Bottom fouling. It’s a problem as old as boats. The Phoenicians and Greeks smeared hulls with pitch mixed with wax or tar and applied it hot. Or they mixed arsenic and sulfur with tar in hot oil and burned it into the hull with an iron — a method the ancients called “ship painting”
“Marine Fouling and Its Prevention,” a 1952 report that Woods Hole Oceanographic Institution prepared for the Navy, sheds light on these and other methods in the history of antifouling coverings and coatings.
The Romans used lead sheets fastened with copper nails over a corrosion-preventing layer of paper or cloth. While that process did keep ship worms at bay, seaweed still fouled the bottom; even still, the method remained popular well into the Middle Ages. (Leonardo da Vinci helped by inventing a machine for making sheet lead.)
Christopher Columbus preferred the antifouling qualities of a coating. His ship bottoms were “painted” with tallow and pitch. Fellow explorer Vasco da Gama charred his hulls to a depth of “several inches.”
Antifouling “paints” emerged in the 17th century. They were noxious mixtures: powdered iron, cement and a copper compound; glass mixed with tar, oil and lime; molten tin in a paste of zinc, limewater, black soap and salts of zinc; arsenic, iron sulfide and zinc mixed with varnish. They did not have a good reputation.
Then came copper sheathing. The 18th century cure-all worked as a protection against worms and didn’t foul. The USS Constitution, “Old Ironsides,” was copper-clad.

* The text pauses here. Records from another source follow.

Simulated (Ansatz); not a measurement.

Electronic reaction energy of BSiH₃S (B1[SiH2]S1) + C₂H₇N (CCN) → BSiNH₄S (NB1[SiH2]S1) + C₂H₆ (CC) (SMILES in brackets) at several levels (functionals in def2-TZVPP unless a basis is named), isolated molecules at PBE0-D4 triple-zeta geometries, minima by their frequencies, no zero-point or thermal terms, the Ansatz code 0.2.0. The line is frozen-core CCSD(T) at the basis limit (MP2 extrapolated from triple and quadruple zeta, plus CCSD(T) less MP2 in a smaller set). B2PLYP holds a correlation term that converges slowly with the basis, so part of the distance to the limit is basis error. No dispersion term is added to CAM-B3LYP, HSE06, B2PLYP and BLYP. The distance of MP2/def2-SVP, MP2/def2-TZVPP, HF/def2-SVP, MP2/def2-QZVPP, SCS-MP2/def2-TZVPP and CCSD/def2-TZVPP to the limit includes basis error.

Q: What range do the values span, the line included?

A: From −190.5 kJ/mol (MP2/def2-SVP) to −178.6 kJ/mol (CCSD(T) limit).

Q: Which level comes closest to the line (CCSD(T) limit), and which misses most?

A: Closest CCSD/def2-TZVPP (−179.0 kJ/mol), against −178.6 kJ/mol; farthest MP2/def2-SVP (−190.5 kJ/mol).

The 19th century iron hull changed all that. At first, the copper sheathing was insulated from the iron hull with a layer of felt soaked in tar; it didn’t work, and the demand for a non-corrosive, antifouling coating increased. The 20th century provided it. In 1908, the Navy approved a coating using red mercuric oxide in gum shellac, grain alcohol, turpentine and pine tar oil. Zinc oxide, zinc dust and “Indian red” were further additives.